Information Maintained by the Office of Code Revision Indiana Legislative Services Agency
IC 28-15-6
     Chapter 6. Lending Limits

IC 28-15-6-1
Limits to single borrowers
    
Sec. 1. The following limits apply to the loans that a savings association may make to one (1) borrower:
        (1) Loans that a savings association may make to one (1) borrower are restricted by the provisions of 12 U.S.C. 84 and 12 CFR 32.
        (2) Notwithstanding subdivision (1), a savings association may loan to one (1) borrower no more than the lesser of:
            (A) an amount equal to four percent (4%) of the assets of the savings association; or
            (B) five hundred thousand dollars ($500,000).
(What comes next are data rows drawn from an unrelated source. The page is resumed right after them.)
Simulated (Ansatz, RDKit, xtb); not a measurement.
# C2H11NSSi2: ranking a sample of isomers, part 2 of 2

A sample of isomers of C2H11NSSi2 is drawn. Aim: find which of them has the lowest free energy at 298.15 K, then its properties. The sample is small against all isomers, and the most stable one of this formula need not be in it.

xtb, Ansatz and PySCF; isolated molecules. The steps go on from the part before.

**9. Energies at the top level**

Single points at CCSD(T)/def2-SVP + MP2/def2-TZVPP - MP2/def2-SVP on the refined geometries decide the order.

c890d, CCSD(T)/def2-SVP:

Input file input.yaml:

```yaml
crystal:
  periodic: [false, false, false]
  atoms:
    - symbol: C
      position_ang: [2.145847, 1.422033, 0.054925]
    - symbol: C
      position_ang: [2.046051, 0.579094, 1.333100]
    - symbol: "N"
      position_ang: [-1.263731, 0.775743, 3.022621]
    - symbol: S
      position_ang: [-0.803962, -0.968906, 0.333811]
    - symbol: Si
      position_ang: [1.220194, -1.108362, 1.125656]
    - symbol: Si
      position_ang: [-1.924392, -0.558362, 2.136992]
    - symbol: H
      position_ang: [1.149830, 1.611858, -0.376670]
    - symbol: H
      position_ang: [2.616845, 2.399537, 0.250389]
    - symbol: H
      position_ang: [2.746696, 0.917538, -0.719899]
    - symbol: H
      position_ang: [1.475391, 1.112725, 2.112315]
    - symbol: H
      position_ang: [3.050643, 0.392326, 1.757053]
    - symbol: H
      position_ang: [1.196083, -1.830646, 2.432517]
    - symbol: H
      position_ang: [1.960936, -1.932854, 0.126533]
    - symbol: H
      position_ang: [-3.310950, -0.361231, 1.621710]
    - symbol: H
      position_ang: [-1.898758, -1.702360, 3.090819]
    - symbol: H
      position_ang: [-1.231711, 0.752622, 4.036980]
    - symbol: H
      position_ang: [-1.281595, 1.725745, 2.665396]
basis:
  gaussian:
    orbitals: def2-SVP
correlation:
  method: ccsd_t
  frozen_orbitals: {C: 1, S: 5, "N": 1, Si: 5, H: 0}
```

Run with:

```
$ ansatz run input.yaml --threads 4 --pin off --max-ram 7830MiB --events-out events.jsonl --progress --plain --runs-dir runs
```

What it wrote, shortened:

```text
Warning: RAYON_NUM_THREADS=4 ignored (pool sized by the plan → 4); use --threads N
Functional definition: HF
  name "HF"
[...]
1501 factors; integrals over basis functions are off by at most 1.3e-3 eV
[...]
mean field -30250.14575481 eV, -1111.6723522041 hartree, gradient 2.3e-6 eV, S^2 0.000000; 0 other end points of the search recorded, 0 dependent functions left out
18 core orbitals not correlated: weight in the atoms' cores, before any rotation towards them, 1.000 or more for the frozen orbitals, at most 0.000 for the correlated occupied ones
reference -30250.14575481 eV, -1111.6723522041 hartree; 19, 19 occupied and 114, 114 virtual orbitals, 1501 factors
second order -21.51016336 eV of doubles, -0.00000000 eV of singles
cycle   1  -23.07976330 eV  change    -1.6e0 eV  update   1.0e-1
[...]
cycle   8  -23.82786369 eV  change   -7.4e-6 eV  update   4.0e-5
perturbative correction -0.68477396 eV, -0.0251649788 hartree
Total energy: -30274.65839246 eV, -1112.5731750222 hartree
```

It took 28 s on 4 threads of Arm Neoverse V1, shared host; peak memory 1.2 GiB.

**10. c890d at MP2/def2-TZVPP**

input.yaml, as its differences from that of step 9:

        (3) Notwithstanding subdivisions (1) and (2), a savings association may make loans to one (1) borrower to develop domestic residential housing units in an amount equal to or less than thirty percent (30%) of the savings association's unimpaired capital and surplus if:
            (A) the final purchase price of each single family dwelling unit whose development is financed under this section does not exceed five hundred thousand dollars ($500,000);
            (B) loans made under this subdivision to all borrowers do not in the aggregate exceed one hundred fifty percent (150%) of the savings association's unimpaired capital and surplus; and
            (C) the loans made under this subdivision comply with the applicable loan to value requirements that apply to federal savings associations.